It's been hard changing my daily habits, just as it is for anyone. It's not that I don't love 3B with all of my being--I do--but I was used to lolling around on Sundays without having to scrape poop off of someone's ass half a dozen times. But, as I changed my routines out of necessity, I found that I enjoy the new ones far more--even with all the diaper changing. Before, Mama and I certainly kept each other company and had fun, but neither of us was as much fun as watching 3B discover the world, in part because, in so doing, he's helping us discover the world. This week, he's started turning pages in books as we read them, and several times I've sat and watched him flip the page back and forth, staring intently, slackjawed, at the book, figuring out how it works.

It's the same look I would have if a goldfish swam circles in the air above our kitchen sink, and that's how new and strange the world must be to 3B. Watching him, I'm reminded to leave behind what I believe and know about the world and look at it for the first time, if I can, and allow myself to be amazed and feel joy at what I see.

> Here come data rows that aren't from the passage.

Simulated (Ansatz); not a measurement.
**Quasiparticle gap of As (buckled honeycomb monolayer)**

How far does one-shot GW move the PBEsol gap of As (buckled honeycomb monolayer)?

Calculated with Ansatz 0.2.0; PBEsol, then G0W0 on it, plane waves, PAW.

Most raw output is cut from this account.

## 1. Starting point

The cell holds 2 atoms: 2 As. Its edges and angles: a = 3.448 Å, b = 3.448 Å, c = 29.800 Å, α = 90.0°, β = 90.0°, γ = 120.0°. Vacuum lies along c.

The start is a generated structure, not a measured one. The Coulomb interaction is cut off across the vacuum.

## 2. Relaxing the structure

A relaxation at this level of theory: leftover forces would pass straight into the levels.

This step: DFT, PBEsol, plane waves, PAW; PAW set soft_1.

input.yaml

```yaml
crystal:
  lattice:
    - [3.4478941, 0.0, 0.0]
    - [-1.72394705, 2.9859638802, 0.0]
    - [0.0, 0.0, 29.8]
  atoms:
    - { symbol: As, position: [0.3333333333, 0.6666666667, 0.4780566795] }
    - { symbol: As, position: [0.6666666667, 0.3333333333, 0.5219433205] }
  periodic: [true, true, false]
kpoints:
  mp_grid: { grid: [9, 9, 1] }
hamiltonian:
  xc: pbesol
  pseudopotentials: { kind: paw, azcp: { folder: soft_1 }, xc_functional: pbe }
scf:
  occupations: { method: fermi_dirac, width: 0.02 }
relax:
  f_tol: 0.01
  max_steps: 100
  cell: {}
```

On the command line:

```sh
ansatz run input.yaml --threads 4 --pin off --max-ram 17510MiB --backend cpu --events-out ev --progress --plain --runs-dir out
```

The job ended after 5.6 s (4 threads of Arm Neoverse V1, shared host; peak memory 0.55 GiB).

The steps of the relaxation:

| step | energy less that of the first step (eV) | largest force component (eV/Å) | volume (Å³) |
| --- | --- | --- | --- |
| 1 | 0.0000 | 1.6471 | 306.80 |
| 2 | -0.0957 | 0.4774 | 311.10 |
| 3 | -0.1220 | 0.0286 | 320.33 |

Often, we reap such great rewards when we make what seem like painful changes in habits to conform to how the world is now, rather than continuing with our habitual reactions to the world as we once knew it to be. Often, however, we can't reap those rewards because we can't shift our mental model to match the new situation that surrounds us, and it seems to me that this is a greater problem amongst our leadership than the whining the Stein is kvetching about.

Another illustration of boomers who can't understand how outdated their modes of thought are, came in today's Times Magazine, in the Tales from Tehran interview with Abbas Kiarostami. He described his treatment by U.S. immigration officials at JFK: "I had two and a half hours of Q. and A."

I'm not the first to observe that our government's approach to the difficulties of traffic, legal and illegal, across our borders since 9/11 is deeply flawed at best. However, it occurred to me today for the first time that these flawed tactics are logical, given our boomer-leaders, who still believe that bigger is better and will always win the day. Although this has been disproved many times since Microsoft whupped IBM's ass in controlling the PC marketplace, boomers are old dogs, and it's hard for many of them to learn new tricks. I grant that this is a sweeping generalization, and I know that there are boomers with nimble enough minds and spirits to change with the times, but I have yet to see them run a major international company or government near me.

Rather than intelligent sifting of data at the granular level, relying on many small bits of information aggregated into a whole that is greater than the sum of its parts, which is how businesses around the world have made vast increases in accuracy and efficiency, our boomer-leaders repeatedly apply a blunt-force approach. My guess is that using Google, which relies on the knowledge of dispersed crowds, to run a few searches with skillfully selected search strings would reveal more about Kiarostami than his two-hour date with the immigrations officials at JFK. This would not only save Kiarostami time and engender warmer feelings from this influential Iranian toward the U.S., but also it would save the immigrations officials time, allowing them to focus more closely on those who do deserve scrutiny and who are far more likely to slip in under the radar than a man who is due to be interviewed by the New York Times.

For me, then, the petulance of our leaders that Stein observed is an added insult, but not nearly as vexing as the problem of having one-size-fits-all, bigger-is-better, assembly-line MBAs running a country that is increasingly facing niche, small and finite, and unique difficulties. It appears that all of our leaders have missed the Cluetrain. Perhaps at the next station, some new leaders will get on board. For 3B's sake, I hope so.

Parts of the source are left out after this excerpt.